I have a dataset of 1,000s of date times of events, event A and event B. I am looking to test if there is some dependence between them. To do so I wish to randomly shuffle the times in A and B, calculate the diff time between each observation i.e. A to B, then calculate the mean of all diff times. I wish to repeat this test 100s of times.
Im therefore looking for a loop or function rather than copy paste the code.
# the data frame is structured like this with many more observations
set.seed(10)
A <- sample(seq(as.Date('1999/01/01'), as.Date('2000/01/01'), by="day"), 12)
B <- sample(seq(as.Date('2000/01/01'), as.Date('2010/01/01'), by="day"), 12)
df <- data.frame(A, B)
I have been able to generate the output needed as follows, but need to repeat this many time, i.e. have 100s of mean_shuffled results
shuffled_A = sample(df$A)
shuffled_B = sample(df$B)
df_shuffled <- data.frame(shuffled_A, shuffled_B)
df_shuffled$diff <- difftime(df_shuffled$shuffled_B, df_shuffled$shuffled_A)
mean_shuffled <- mean(df_shuffled$diff)
following @jblood94 comments the below has been added
# the data frame is structured like this with many more observations
set.seed(100)
A <- sample(seq(as.Date('1999/01/01'), as.Date('2000/01/01'), by="day"), 120)
B <- A + 2 # as I am testing that B is dependent on A, so B always takes place after A
df <- data.frame(A, B)
df = transform(df, C = sample(A), D = sample(B), E = sample(A), G = sample(B) ) # to create two shuffled diff times
df$diff <- difftime(df$B, df$A) # observed data
df$diff_shuffle1 <- abs(difftime(df$D, df$C, units = "days")) # A and B are at random times but I have added abs() as the diff time can be positive or negative
df$diff_shuffle2 <- abs(difftime(df$G, df$E, units = "days")) # A and B are at random times 2
mean(df$diff) # observed mean
mean(df$diff_shuffle1) # shuffled time difference between A and B is they happen at random times
mean(df$diff_shuffle2) # shuffled time difference between A and B is they happen at random times
You can wrap what you've done in a for()
loop for a given number of loops/simulations
nsims
and track each simulation sim
as it loops around and add the result each to the output
. Note the static data
name, and the dynamic df
in the loop.
set.seed(100)
A <- sample(seq(as.Date('1999/01/01'), as.Date('2000/01/01'), by="day"), 120)

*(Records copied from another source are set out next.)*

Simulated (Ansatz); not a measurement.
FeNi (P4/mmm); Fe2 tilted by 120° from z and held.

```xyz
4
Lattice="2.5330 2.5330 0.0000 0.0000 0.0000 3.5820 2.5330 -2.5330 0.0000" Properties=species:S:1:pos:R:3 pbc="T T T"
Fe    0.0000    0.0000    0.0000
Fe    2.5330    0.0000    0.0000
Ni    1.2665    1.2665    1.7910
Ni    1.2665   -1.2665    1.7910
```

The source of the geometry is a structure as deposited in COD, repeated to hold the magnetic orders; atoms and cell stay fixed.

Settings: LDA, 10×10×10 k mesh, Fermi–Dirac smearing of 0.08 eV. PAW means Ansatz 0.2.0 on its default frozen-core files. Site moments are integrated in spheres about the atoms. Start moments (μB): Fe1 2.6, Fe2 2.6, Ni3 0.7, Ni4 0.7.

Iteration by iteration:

B <- A + 2 # as I am testing that B is dependent on A, so B always takes place after A
data <- data.frame(A, B)
nsims <- 100
sim <- 1
output <- data.frame()
for(i in 1:nsims){
df = transform(data, C = sample(A), D = sample(B), E = sample(A), G = sample(B) ) # to create two shuffled diff times
df$diff <- difftime(df$B, df$A) # observed data
df$diff_shuffle1 <- abs(difftime(df$D, df$C, units = "days")) # A and B are at random times but I have added abs() as the diff time can be positive or negative
df$diff_shuffle2 <- abs(difftime(df$G, df$E, units = "days")) # A and B are at random times 2
obsM <- mean(df$diff) # observed mean
shuf1M <- mean(df$diff_shuffle1) # shuffled time difference between A and B is they happen at random times
shuf2M <- mean(df$diff_shuffle2) # shuffled time difference between A and B is they happen at random times
out <- data.frame(obsM,shuf1M,shuf2M,sim)
output <- rbind(output,out)
sim <- sim+1
}
output